FOM: geometry

Neil Tennant neilt at mercutio.cohums.ohio-state.edu
Thu Oct 8 14:27:37 EDT 1998


Robert Black wrote (Thu Oct  8 12:23 EDT 1998)
 
 > If one also takes a structuralist attitude to arithmetic, as many of us do,
 > then it would seem that there is no asymmetry between arithmetic and
 > geometry left.  So it seems to me that Mic's question boils down to:
 > should we be structuralist about arithmetic?  And the arguments on both
 > sides of that question are pretty familiar.
 
Surely the kind of 'structuralism' at issue in the case of arithmetic is
different from that in the case of geometry?  As I understand it,
structuralist philosophers of mathematics (my colleague Stu Shapiro comes
to mind here; but presumably one could include also Resnik and Hellman)
propose 'stucturalism' as a response to the Benacerraf problem---namely,
that no *particular* sequence of sets has any privileged claim to 'be'
'the' natural numbers. Rather, all that there "is" to the natural number
sequence is its pattern, or structure, which could be instantiated by
many different kinds of things. This kind of structuralism, therefore,
can be advanced even in the case of a mathematical structure of which we
take ourselves to have a *categorical* conception (as we do for the natural
number sequence, even if it means advancing a second-order characterization).
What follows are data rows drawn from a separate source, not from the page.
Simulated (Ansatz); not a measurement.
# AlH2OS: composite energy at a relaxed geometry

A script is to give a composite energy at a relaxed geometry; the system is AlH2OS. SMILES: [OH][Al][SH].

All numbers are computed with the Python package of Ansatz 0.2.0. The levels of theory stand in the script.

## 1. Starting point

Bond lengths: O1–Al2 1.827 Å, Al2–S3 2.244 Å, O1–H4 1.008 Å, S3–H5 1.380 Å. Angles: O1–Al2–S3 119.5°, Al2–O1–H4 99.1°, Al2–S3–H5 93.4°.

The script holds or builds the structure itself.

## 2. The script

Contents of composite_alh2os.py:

But the structuralism that arises in the case of geometries has more to
do with there not being any correspondingly categorical conception of 
structured  geometrical space. Metrics can vary (Euclidean v. Riemannian, say), 
as can incidence relations (affine v. projective, say). Thus, geometries
may perhaps be better likened to groups, rings, fields etc., whose 
theories do not aspire to characterize any of them categorically.

So, to the extent that one can still hang on to a *categorical* conception
of the natural numbers, but cannot do so for the spaces treated in geometry,
perhaps this use of 'structuralism' hides an important ambiguity.